European stocks rebounded on Friday after ECB president Mario Draghi said the central bank is ready to expand its asset purchasing programme if inflation in the eurozone continues to lag.

Speaking at a European banking conference in Frankfurt on Friday, Draghi said the central bank will take all the necessary steps to raise inflation as fast as possible.

“If, on its current trajectory, our policy is not effective enough to achieve this, or further risks to the inflation outlook materialise, we would step up the pressure and broaden even more the channels through which we intervene, by altering accordingly the size, pace, and composition of our purchases,” Draghi said.

Although inflation in the currency union edged up to 0.4 per cent in October, it remains well below the 2 per cent target.

The speech was seen by the markets as a concrete step towards further quantitative easing, and European shares gained ground while the euro fell as a result.

The European currency dropped 0.8 per cent against the US dollar to $1.2434 and 0.7 per cent against sterling to £0.7931.

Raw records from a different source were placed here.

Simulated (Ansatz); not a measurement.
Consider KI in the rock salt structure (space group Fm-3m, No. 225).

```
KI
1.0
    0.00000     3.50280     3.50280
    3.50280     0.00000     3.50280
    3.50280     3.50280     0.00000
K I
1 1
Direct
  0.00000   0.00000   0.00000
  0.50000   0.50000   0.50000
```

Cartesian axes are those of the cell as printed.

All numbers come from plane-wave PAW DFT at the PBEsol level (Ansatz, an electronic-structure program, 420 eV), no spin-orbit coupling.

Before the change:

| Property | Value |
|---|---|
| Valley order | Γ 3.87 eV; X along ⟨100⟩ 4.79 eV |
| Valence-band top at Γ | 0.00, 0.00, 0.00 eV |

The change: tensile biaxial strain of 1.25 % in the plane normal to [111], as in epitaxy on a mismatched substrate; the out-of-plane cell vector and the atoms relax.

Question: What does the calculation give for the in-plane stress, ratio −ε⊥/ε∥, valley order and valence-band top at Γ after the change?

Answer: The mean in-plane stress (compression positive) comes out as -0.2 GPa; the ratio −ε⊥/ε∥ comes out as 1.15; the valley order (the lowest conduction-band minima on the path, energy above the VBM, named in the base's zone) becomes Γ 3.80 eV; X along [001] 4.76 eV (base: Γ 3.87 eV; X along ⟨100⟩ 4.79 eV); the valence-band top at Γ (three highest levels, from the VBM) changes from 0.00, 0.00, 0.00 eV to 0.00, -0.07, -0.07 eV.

Germany’s DAX index, which fell on weak economic data yesterday, rebounded 1.8 per centby mid-morning to trade at 9,655.

France’s CAC 40 traded 1.4 per cent higher, while Spain’s Ibex 35 and Italy’s FTSE MIB were up as much as 2.2 per cent and 2 per cent respectively.

The FTSE 100 index was also lifted by the global market resurgence, trading 0.8 per cent up at 6,734.

Draghi’s comments follow a recent warning from Standard & Poor’s about a potential triple-dip recession in Europe.

S&P’s chief European economist Jean-Michel Six said earlier this week the ECB has “one last arrow” to avoid recession, “and that is quantitative easing of €1trn”.